Dateline: June 11, 2018. Abuja. Artificial barriers and shared prejudices crumbled like a pack of cards at the Ladi Kwali Hall of Sheraton Hotel and Towers when I met, for the first time, former governor of Edo state, Comrade Adams Aliyu Oshiomhole. The truth is: my paths never crossed his when I was pounding the streets plying my trade as a reporter. Validation: I did not cover the labour beat when he was president of the Nigeria Labour Congress (NLC). And, when he was in Edo state for eight years, I was in Abuja from where I was monitoring the affairs of my state under his stewardship.
In the course of that journalistic exertion, I had written, just like I had done about the previous administrations, a number of analyses and opinions in the media about the Oshiomhole government and his politics. Amid the tension of misconstrued objectives harboured and nurtured by some overzealous officials and friends who had the privilege of working in his administration, an otherwise altruistic enterprise, geared towards the process of promoting good governance in my state, suffered critical stereotype. I could, therefore, not escape unwarrantable condemnation.

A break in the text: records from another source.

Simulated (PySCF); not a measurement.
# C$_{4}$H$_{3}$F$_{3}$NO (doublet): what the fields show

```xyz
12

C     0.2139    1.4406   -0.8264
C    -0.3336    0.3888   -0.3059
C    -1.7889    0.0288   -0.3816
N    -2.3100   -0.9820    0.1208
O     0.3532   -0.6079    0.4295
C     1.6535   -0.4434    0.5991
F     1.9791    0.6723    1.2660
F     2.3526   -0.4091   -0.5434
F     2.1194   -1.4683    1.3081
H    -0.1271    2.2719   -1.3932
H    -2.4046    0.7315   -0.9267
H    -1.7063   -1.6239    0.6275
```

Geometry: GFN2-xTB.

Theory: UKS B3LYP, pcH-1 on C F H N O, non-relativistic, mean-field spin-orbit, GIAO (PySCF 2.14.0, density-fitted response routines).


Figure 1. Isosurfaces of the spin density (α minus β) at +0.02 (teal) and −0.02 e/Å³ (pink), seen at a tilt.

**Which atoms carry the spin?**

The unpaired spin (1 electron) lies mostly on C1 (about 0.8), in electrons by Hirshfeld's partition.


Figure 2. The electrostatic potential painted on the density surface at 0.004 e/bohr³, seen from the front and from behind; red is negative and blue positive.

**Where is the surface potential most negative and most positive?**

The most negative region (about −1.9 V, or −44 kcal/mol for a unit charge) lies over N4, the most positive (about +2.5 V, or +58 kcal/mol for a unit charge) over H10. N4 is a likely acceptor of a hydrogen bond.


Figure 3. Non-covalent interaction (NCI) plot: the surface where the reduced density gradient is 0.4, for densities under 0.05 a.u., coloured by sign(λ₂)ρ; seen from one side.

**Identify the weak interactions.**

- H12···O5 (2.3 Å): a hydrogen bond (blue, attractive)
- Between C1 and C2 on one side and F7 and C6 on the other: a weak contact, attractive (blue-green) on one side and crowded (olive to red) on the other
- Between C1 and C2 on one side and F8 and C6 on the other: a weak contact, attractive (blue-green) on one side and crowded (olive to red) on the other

My momentous meeting with Oshiomhole, albeit short and sharp like the angel’s visit, took place on the neutral ground of Ladi Kwali Hall. Oshiomhole’s former Chief of Staff, Honourable Patrick Obahiagbon, made it possible. He had invited me to attend a dinner being hosted by his boss in celebration of the posthumous national honours conferred by President Muhammadu Buhari on the winner of the annulled June 12, 1993 presidential election, the late Chief M.K.O. Abiola and human rights lawyer, the late Chief Gani Fawehinmi, who played a frontline role in the struggle for the revalidation of the June 12 mandate.
At the venue, I shared a table with Obahiagbon at the end of the hall. He had excused himself to conduct his boss from table to table to greet guests that were already seated and I was left alone on the table. However, that did not diminish the weight of the courtesy by Oshiomhole when he got to me. The tenor of the pleasantries changed when Obahiagbon introduced me; on hearing my name, Oshiomhole could not hold back his excitement. “Oh yes, Sufuyan Ojeifo. Good to meet you at last. You are a brilliant and gifted writer. I read your writings. I know you are sitting at the back here so you can capture everything that happens here today”, he said as we pumped hands. He cracked a joke bordering on the use of bombasts with Obahiagbon as the butt of it.
After we were photographed, he gave Obahiagbon a carte blanche to arrange a subsequent get-together for us to meet minds on issues. I left with some impressions. I saw through the veneer of combustibility and combativeness that have become parts of his writ-large identity, as a dogged labour activist, a streak of amiableness and affection. Obahiagbon would later tell me something that I found difficult to believe: that Oshiomhole is naturally a shy person who, most times, finds it difficult to look into people’s eyes during conversations. He, however, gave a caveat: but do not assault his sensibilities or attack his convictions otherwise, you will awaken the lion in him. I was able to deconstruct and rationalise the ramifications of the Oshiomhole phenomenon within that context.
Significantly, Oshiomhole is defined by his antecedents and pedigree, and not by his diminutive physical stature or height. Even though, the weight of evidence -size and height- is heavily not in his favour, yet, wherever he goes countrywide, his presence is elephantine and he enjoys essential approbation. Journalists are wont to deploy the two words to describe the highly fecund labour leader, restless political aficionado and inimitable public space man. It is indeed interesting to know that he is aware of journalists’ pleasure to engage in the seemingly ludicrous pigeonholing.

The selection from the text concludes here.